On 1/16/26 5:01 PM, Randall Rose wrote:
Of course, if you can recommend a way of finding out which of the thousands of 
packages that currently are or might later be on my machine could be listening 
to the network, I would appreciate hearing.  That would be useful information.  
I just don't know it.

My approach is to do a port scan of myself, to check what network ports are open and listening for incoming connections using "nmap", pretty standard program.

First, find out what your network address, say it is 10.1.2.3, then run something like:

  nmap -A -T3 10.1.2.3

When I run it against my laptop I get:

root@theseion:/home/kentborg# nmap -A -T3 10.0.0.184
Starting Nmap 7.95 ( https://nmap.org ) at 2026-01-16 19:06 PST
Nmap scan report for theseion.lan (10.0.0.184)
Host is up (0.000058s latency).
All 1000 scanned ports on theseion.lan (10.0.0.184) are in ignored states.
Not shown: 1000 closed tcp ports (reset)
Too many fingerprints match this host to give specific OS details
Network Distance: 0 hops

OS and Service detection performed. Please report any incorrect results at https://nmap.org/submit/ .
Nmap done: 1 IP address (1 host up) scanned in 1.72 seconds
root@theseion:/home/kentborg#

Nothing listening, very boring.

Note that if you do an nmap of "localhost" you will see what is visible from within the machine looking at itself, and can get different answers, you need to specify your IP address to get what others see. Even then it is probably cleaner to do the nmap from a different machine to really get the outside world's perspective.


When I run at against one of my e-mail servers, much more interesting.
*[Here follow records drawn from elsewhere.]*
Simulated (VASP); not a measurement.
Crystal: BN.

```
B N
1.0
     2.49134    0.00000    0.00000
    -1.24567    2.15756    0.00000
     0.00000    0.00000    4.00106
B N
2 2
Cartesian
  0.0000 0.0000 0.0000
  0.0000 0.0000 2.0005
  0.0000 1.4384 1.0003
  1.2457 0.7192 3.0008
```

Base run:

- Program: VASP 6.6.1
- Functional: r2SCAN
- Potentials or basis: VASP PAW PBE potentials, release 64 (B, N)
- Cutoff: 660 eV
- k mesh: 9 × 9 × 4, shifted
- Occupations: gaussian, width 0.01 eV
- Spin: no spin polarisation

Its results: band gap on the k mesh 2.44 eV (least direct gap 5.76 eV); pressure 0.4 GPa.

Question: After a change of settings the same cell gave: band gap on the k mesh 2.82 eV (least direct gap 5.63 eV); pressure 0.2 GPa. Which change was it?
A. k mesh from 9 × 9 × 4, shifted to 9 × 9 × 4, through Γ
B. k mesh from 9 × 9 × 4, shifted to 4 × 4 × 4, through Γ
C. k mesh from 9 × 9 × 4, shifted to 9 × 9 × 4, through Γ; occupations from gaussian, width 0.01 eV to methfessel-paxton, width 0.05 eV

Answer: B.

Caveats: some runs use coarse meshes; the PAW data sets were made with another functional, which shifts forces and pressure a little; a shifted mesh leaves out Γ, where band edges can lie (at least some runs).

I won't paste in the whole output, but I see something is listening on:

- port 22  sshd, good, I use that everyday
- port 25  smtpd, good, needed for incoming e-mail
- port 145  imapd, good, for users to read e-mail
- port 465  ssl/smtp, good, also for users to send e-mail
- port 993  imapd, good, for users to read e-mail, maybe I don't need both.

That's it.


When I do a scan of my web server I see:

- port 22  sshd again
- port 25  smtpd again, though it accepts mail for almost nothing
- port 80  web
- port 443  encrypted web

Again, just what I expect.


If I were to put on a firewall I would have to let those through, and I would block attempts to talk to…all the other possible ports, that nothing is listening to anyway.